Confiscating ‘suspected heroin’ Convenient alibi ?

Time to raise certain questions. Not uncommon, in fact very often, it is that one comes across the term, ‘suspected’ qualifying any contraband stuffs confiscated from anyone or anywhere and so it is that it is more often a case of ‘suspected heroin, suspected so and so on stuff’ seized and the identified person handed over to so and so police station etc. In the face of the police or any law enforcing agency unable to scientifically deduce that the seized items are indeed banned drugs, it is acceptable that the seized items are qualified by the term ‘suspected’ but it gets dicey when no further reports come forth on whether the ‘suspected seized’ stuffs are indeed drugs or not. Making things more uncomfortable is the possibility that the term ‘suspected’ can prove to be legal loopholes and it does not take any wizardry to work out that in the long time it takes for the Court to come to a conclusion, many things can happen. If arms can go missing from the Arms Kote of Manipur police and which made news all over the place not so long back, there is no reason not to believe that anything can happen to the ‘seized stuffs’ and qualifying the confiscated items with the term ‘suspected’ can certainly be exploited. Time for all concerned to look into this matter and the police ought to keep the people updated on the status of the ‘suspected stuffs’ seized. If laboratory tests of further investigations reveal that the seized items are not drugs or any banned stuffs then a clarification should be issued, at least to clear the name/s of the person/s from whom the items were seized. Not politicising it, but this is a point which political parties, particularly those sitting on the Opposition bench, can and should raise in the run up to the Assembly election. Poke where it matters and this is perhaps the best way to let the police stop playing with words such as ‘suspected’ and how can anyone be arrested on the mere suspicion that he or she is a carrying some ‘suspected contraband stuff ?’
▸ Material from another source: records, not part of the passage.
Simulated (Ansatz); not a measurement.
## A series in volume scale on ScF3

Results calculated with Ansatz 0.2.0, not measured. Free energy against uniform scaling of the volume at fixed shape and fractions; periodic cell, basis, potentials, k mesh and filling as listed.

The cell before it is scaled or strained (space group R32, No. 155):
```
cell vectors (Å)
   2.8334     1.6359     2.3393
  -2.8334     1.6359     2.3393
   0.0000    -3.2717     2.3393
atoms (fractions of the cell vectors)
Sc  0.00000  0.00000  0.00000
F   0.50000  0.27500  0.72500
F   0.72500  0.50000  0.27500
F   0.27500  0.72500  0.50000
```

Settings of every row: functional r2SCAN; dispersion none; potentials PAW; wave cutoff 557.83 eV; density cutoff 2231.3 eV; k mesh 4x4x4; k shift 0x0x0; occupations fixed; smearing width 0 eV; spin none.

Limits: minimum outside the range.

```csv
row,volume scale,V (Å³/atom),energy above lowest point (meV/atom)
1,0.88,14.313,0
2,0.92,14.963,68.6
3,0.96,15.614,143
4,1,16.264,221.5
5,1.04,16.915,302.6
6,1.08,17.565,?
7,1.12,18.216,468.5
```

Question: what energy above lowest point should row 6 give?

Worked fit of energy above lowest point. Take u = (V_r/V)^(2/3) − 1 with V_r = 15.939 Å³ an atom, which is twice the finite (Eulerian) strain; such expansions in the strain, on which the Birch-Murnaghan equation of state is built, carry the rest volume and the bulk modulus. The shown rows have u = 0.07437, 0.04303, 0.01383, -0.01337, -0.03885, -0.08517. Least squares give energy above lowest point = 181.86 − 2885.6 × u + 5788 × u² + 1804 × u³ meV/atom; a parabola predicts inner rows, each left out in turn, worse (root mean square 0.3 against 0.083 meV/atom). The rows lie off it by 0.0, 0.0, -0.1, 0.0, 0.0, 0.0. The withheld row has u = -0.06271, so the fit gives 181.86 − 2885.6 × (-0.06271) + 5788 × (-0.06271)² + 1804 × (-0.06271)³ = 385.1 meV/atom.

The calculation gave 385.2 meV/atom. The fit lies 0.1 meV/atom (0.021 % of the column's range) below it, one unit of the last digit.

Time to give more teeth to the ‘War on Drugs’ slogan. And the first step towards this would be to do away with the usage of all ambiguous terms such as ‘suspected’ for in the long run, such a term can only be exploited by those behind the smuggling ring. It has also been noted that so far no drug kingpin has been arrested as a follow up measure to the numerous cases of drugs being seized from all over, particularly from the Imphal-Moreh road. Common sense more than says that the man or woman caught  with the consignment of drugs on the road can at best be couriers, who have been roped in to ferry the banned items for a fee. What are the follow up steps that have been taken so far ? Why are the law enforcing agencies silent on this ? Can the slogan ‘War on Drugs’ have any meaning by arresting some pushers from the streets of Imphal and other places and from Imphal-Moreh route ? The answer should be easy to everyone. For the Government to give more teeth to the drive against drugs and its trafficking, the call of the hour is go for the big fishes. Or is this too tall an order, having political implications ? This is another question worth raising and raise one should.